Re: [PATCH v4] iommu: Optimise PCI SAC address trick

From: John Garry
Date: Thu Jun 15 2023 - 08:19:00 EST


On 15/06/2023 12:41, Robin Murphy wrote:

Sure, not the same problem.

However when we switched storage drivers to use dma_opt_mapping_size() then performance is similar to iommu.forcedac=1 - that's what I found, anyway.

This tells me that that even though IOVA allocator performance is poor when the 32b space fills, it was those large IOVAs which don't fit in the rcache which were the major contributor to hogging the CPU in the allocator.

The root cause is that every time the last usable 32-bit IOVA is allocated, the *next* PCI caller to hit the rbtree for a SAC allocation is burdened with walking the whole 32-bit subtree to determine that it's full again and re-set max32_alloc_size. That's the overhead that forcedac avoids.


Sure

In the storage case with larger buffers, dma_opt_mapping_size() also means you spend less time in the rbtree, but because you're inherently hitting it less often at all, since most allocations can now hopefully be fulfilled by the caches.

Sure

That's obviously moot when the mappings are already small enough to be cached and the only reason for hitting the rbtree is overflow/underflow in the depot because the working set is sufficiently large and the allocation pattern sufficiently "bursty".
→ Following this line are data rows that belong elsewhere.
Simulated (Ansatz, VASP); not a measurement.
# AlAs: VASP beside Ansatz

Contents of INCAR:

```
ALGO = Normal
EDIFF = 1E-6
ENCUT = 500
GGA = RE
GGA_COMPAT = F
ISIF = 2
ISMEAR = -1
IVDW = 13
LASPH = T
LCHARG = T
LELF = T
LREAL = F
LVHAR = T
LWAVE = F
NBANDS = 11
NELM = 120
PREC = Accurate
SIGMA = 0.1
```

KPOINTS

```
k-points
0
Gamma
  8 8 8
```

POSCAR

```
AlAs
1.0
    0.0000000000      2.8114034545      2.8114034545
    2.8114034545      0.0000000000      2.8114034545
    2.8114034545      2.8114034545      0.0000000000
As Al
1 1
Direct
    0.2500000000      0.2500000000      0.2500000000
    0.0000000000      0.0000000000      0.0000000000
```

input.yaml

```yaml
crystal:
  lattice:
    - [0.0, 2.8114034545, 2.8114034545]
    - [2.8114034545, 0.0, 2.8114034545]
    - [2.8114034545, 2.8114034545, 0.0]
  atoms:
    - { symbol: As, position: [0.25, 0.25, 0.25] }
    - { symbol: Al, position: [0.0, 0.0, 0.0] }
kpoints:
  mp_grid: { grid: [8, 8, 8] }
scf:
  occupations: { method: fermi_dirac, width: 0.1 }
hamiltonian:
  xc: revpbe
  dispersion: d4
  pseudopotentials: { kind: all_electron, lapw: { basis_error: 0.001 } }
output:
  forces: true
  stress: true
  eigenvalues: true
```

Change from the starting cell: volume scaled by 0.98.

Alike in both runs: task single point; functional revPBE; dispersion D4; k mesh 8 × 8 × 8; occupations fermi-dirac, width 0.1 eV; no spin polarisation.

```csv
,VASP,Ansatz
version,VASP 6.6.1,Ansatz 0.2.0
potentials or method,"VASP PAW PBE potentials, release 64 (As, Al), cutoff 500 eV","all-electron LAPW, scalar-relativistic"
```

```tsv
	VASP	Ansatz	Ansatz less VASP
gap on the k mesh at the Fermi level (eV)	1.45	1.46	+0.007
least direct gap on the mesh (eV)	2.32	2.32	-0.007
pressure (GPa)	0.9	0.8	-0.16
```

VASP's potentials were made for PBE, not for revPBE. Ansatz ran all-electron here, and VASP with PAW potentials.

After a bit of checking, this is same issue https://lore.kernel.org/linux-iommu/20230329181407.3eed7378@xxxxxxxxxx/, and indeed we would always be using rcache'able-sized mappings.

So you think that we are reaching the depot full issue when we start to free depot magazines in __iova_rcache_insert(), right? From my experience in storage testing, it takes a long time to get to this state.

Thanks,
John